Insanity has been defined as doing things repeatedly, expecting different results. 

Has this been a case in your life? When I examine my hurts, habits and hangups in life recently, exposing them as the things that I am really powerless to overcome, I realized that in my own effort to overcome these things, I have been doing the very same things over and over again. These things only produce for me the same results over and over again. Yet, at the end of the day, I get so frustrated in myself for not getting the results I wanted. 

I know that a relationship I wanted to bloom really is not working anymore so I end up withdrawing and isolating myself from people. Yet at the end of the day, I find myself again desperately trying to cling to people who are outrightly rejecting me. It is insane.

I know that when these pangs of pain and gloom overshadow me again, I will try to comfort myself by browsing the internet. Yet at the end of the day, I will see myself again in unsuitable sites. Seeing these materials only worsens my despair and guilt for myself. It is insane.

Living with insanity is a hopeless case if I will continue to just live with it forever. 

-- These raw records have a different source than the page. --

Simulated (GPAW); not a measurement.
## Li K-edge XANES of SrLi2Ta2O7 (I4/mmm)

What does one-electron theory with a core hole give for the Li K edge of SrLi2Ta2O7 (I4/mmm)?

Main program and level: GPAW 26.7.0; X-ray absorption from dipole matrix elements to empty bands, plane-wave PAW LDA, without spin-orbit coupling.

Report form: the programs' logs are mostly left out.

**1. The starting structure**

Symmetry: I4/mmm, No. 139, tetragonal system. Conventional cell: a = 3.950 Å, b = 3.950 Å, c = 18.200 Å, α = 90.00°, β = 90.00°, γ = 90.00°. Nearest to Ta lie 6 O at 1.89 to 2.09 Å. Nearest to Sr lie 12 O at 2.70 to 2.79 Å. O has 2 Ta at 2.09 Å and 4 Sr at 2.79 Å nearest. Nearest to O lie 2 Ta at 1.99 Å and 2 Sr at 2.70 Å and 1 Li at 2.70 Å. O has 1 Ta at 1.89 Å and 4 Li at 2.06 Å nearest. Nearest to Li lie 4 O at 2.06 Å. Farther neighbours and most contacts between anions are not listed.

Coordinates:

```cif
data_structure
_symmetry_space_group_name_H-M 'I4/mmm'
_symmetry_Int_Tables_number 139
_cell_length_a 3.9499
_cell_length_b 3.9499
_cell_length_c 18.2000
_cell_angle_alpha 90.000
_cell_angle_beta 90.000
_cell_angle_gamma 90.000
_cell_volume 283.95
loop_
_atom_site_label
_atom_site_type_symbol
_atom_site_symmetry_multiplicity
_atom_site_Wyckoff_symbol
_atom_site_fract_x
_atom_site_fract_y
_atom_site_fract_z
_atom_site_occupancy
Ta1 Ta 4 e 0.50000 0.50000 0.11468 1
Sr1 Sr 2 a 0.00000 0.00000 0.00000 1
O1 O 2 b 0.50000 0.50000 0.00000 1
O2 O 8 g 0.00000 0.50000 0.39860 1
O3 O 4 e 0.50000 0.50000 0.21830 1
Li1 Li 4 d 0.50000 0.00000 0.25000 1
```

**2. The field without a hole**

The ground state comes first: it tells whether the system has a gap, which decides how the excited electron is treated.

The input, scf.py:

Is there hope for people like me to be sane again? Where can I find the power to be whole in myself again?

These verses in Philippians produce the answer, the end to my seeking of a Higher Power greater than all my best efforts to cope:

that at the name of Jesus every knee should bow, in heaven and on earth and under the earth, and every tongue acknowledge that Jesus Christ is Lord, to the glory of God the Father. (Philippians 2:10‭-‬11 NIV)

for it is God who works in you to will and to act in order to fulfill his good purpose. (Philippians 2:13 NIV)

Do everything without grumbling or arguing, so that you may become blameless and pure, “children of God without fault in a warped and crooked generation.” Then you will shine among them like stars in the sky (Philippians 2:14‭-‬15 NIV)

Jesus not only saved me from my past, present and future sins but He also gave me the power to overcome the things I do not want to do anymore. His redeeming love on the Cross has purchased for me a brand new life of freedom. I only have to let Jesus’ pursuing love fill me.

Not until my only heart’s desire is to please God will I find the freedom that I am looking for. 

Not until I surrender to the power of salvation that Jesus Christ availed for me will I find the way to my wholeness and sanity again. 

Jesus is working in me the desire and power to do the things that please Him. The efforts do not and should not come from my strength but by the power and strength God gives me. I can be whole again in Christ.

Prayer:

Dear Jesus, thank You for Your love. Thank You for the power You have supplied us, purchased by Your blood on the cross. We will not live defeated lives because of your work in us. Help us to rely on you for our wholeness. In Jesus’ Name, amen!